RE: Freedom of speech, under attack in the West

Irvine Muslim Students Convicted of Shouting at Israeli Ambassador

In a trial that never should have taken place, ten Muslim students at UC Irvine were convicted Friday of disrupting a speech by the Israeli ambassador on campus last spring.

The twelve-person jury deliberated for two days before agreeing with the prosecutor that coordinated shouts of protest against Israeli policy had violated a law against disrupting public meetings. The students and their supporters argued that they had exercised their freedom of speech, that Ambassador Michael Oren’s talk had been delayed only briefly and that the students were prosecuted because they were Muslims.

The judge sentenced the students to fifty-six hours of community service and up to three years of probation. The students were found guilty of two misdemeanors, including one conspiracy charge for planning their protest.
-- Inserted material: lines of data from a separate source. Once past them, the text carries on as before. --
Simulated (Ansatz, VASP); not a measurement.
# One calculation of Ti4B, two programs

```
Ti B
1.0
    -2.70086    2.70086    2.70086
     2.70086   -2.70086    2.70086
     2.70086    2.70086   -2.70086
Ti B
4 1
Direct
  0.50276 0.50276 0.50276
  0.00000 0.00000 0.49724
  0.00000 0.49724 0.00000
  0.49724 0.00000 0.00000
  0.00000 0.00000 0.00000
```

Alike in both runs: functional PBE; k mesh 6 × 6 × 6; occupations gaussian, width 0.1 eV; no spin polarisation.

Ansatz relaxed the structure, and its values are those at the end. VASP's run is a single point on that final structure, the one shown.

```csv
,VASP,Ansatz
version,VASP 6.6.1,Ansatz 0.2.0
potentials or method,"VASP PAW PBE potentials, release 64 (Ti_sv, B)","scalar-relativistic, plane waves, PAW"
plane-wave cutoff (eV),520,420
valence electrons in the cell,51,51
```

Oren appeared on campus (where I teach history) in February 2010. As Oren began his speech, a student stood up and shouted “Michael Oren, propagating murder is not an expression of free speech!” Police removed him from the room, and then another rose and shouted at Oren, “You, sir, are an accomplice to genocide!” He was removed, and nine more followed. A total of eleven were arrested. (One pled guilty to reduced charges, so only ten went to trial.) The longest interruption, defense attorneys told the jury, lasted only eight seconds, and the total amount of time taken up by the eleven statements—combined—was roughly one minute.




shows supporters of the ambassador in the audience also shouting, further delaying the proceedings, but they were not removed, arrested or put on trial. The ambassador went on to deliver his speech after a delay of about twenty minutes.

The convictions made headlines around the world—Google News lists 465 news articles. It wasn’t just the Islamic and left-wing press that objected to the trial. The Los Angeles Times in an editorial called it “a case that never should have been filed.” Even the Orange County Register, a Republican newspaper, said the verdict “chills speech,” and called the case an example of “selective prosecution” that had been “used arbitrarily.”

A group of 100 faculty members, including five deans, had asked Orange County District Attorney Tony Rackauckas to drop the charges, arguing that the students had already been punished by the university—which also banned the Muslim Student Union for one quarter last year—and that further punishment was wrong. The group Jewish Voices for Peace also condemned the prosecution, delivering a petition with 5,000 signatures to the DA at the start of the trial.

The students are likely to appeal, keeping the case in the news for another year or two.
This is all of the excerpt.